My Lords, although the next spending review will determine the exact changes to defence spending priorities, as the Prime Minister stated at the NATO summit last week, we need to invest for the long term in vital capabilities such as future combat air, while simultaneously adapting to a more dangerous and competitive world. The logical conclusion of the investments we propose to embark on and of these decisions is 2.5% of GDP on defence by the end of the decade.
My Lords, I must first say that I am very impressed that the Minister is so on top of her brief; she read it just 20 seconds ago. The NATO summit clearly identified Russia as a clear and present danger. There is a danger of a world war at very short notice. The summit identified a need to spend money on defence. We need to spend that money today. Does the Minister not agree that we need to spend now? It is no good waiting for the end of this spending review. We know that we will not have a fully stocked armoured division available to fight peer-on-peer until the 2030s. We know that our number of frigates will keep falling and not come up again until the 2030s. We might well have had two wars by then. We need to spend now. Does she agree?
To reassure the noble Lord, I tell him that the pack was read, digested and tabbed, but unfortunately it was not where I was. I was very pleased to be reunited with it. What we have seen with recent events is a confirmation of what was identified in the integrated review and the defence Command Paper—that Russia is the current threat. Therefore, the assessment in these papers holds true. However, we are not complacent. We recognise that the context in which we are operating is shifting and we are watching and analysing the situation. We will make adjustments where appropriate, but we should wait in some cases to see what unfolds.
In looking at the priorities for the NATO summit and the longer-term considerations for defence spending, what consideration was given to the urgent need for collaboration on further supplies of ammunition for various weapons? That could otherwise threaten to completely undermine the efforts to defend Ukraine.

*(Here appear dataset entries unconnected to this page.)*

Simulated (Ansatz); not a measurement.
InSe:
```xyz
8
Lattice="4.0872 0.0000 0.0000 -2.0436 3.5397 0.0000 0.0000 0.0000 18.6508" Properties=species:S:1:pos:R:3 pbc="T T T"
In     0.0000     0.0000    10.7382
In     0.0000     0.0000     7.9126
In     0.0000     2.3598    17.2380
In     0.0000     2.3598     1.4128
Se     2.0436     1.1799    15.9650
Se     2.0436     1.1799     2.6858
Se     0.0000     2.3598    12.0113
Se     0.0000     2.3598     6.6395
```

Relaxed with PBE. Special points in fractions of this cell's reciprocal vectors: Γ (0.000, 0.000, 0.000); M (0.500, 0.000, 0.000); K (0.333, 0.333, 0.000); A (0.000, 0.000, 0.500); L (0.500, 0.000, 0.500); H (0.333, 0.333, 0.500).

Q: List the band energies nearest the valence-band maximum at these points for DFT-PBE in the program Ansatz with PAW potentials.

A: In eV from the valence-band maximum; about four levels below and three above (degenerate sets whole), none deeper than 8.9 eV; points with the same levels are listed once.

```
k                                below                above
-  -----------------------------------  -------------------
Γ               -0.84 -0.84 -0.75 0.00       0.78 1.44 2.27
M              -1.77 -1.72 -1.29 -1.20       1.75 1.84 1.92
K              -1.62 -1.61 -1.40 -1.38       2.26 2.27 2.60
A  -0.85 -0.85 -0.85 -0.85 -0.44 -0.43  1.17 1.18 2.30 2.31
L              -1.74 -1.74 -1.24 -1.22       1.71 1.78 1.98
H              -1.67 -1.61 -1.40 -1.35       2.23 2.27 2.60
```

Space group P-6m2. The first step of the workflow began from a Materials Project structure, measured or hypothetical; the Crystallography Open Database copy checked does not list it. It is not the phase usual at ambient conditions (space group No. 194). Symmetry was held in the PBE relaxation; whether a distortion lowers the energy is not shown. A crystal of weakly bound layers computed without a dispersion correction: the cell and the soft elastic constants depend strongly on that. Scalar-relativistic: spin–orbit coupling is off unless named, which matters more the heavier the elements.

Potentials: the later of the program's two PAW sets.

I thought someone was going to answer the question for me; all offers of help gratefully received. My noble friend identifies a significant issue that was the subject of extensive discussion at the recent NATO summit. The MoD continues to understand the implications of the war in Ukraine for the readiness and resilience of our Armed Forces, for the health of our industrial base and for our review of our stocks of weapons and munitions, because that forms a key element of the analysis we carry out. All parties to NATO are doing similar things, but I reassure my noble friend that this department remains fully engaged with industry, allies and partners to ensure that all equipment and munitions granted in kind are replaced as expeditiously as possible.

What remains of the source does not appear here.